By Andrew Osborn
MOSCOW (Reuters) - Vladimir Putin has created a new directorate inside the Russian army to promote patriotism, evoking memories of a Soviet practise that once saw soldiers taught the precepts of Marxism and Leninism by political commissars.
The move, approved by Putin in a presidential decree published on Monday, will affect Russia's around 1 million active military service people and appears designed to ensure soldiers' loyalty at a time when Moscow is locked in a geopolitical standoff with the West.
"In conditions of a global information and psychological confrontation (with the West) the role of political and moral unity within the army and society drastically grows," Alexander Kanshin, who sits on a civilian body that shapes military policy, told Interfax news agency in February.

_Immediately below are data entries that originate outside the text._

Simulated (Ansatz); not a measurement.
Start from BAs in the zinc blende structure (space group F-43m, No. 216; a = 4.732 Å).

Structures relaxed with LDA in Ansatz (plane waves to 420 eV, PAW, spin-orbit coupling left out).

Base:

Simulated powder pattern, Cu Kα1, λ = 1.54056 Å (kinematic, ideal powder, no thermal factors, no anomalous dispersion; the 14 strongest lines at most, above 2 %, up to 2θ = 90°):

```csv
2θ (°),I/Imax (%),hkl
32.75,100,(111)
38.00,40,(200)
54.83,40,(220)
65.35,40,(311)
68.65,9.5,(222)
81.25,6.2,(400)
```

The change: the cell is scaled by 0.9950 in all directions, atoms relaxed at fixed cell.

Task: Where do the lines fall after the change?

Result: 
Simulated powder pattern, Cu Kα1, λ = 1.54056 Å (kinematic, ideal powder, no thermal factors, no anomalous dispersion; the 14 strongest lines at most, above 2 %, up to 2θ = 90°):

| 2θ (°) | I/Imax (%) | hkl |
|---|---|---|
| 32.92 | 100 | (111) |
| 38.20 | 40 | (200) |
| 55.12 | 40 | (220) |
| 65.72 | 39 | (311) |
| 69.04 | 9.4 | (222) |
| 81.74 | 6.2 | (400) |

In the Soviet Union, a similar directorate worked to ensure that the army stayed loyal to the then ruling Communist party.
Putin, commander-in-chief of Russia's armed forces, ran as an independent candidate when re-elected to a new term in March, but is supported by the ruling United Russia Party.
His decree said the new directorate would be responsible for "military-patriotic" work and, in a separate decree, Putin made Colonel-General Andrei Kartapolov, a veteran of Russia's conflict in Syria, its new head and a deputy defence minister.
The defence ministry did not release details of the new directorate, but an unnamed military source told the Kommersant daily that Kartapolov would also be responsible for the activities of the Yunarmiya, a patriotic military youth organisation sponsored by the ministry.
After Russia's 2014 annexation of Ukraine's Crimea, seen by the Kremlin as a big success, the military has grown increasingly influential in domestic and foreign policy, especially in Syria.
The Bolsheviks, wary of the army's loyalty, introduced political commissars in 1918. In the late Soviet period, political officers, known as zampolity, tried to ensure soldiers knew their communist doctrine and where their loyalties lay.
Vladimir Scherbakov, a military specialist at the Nezavisimaya Gazeta daily, said Putin's decision to resurrect a version of the Soviet-era directorate raised questions.
"The main question is this. In the Soviet era, the directorate in practise worked in the interests of the Communist Party's central committee. It's not completely clear what military-political work the resurrected directorate will do and more importantly in the interests of which political party."
Others wondered whether the creation of the new directorate was the start of a wider renaissance in ideological education that would draw in schools and colleges, and whether the new instrument would be used to root out young soldiers deemed as too pro-Western.
"All of this is reminiscent of a gradual return to the USSR," wrote Dmitry Drize, Kommersant's deputy editor.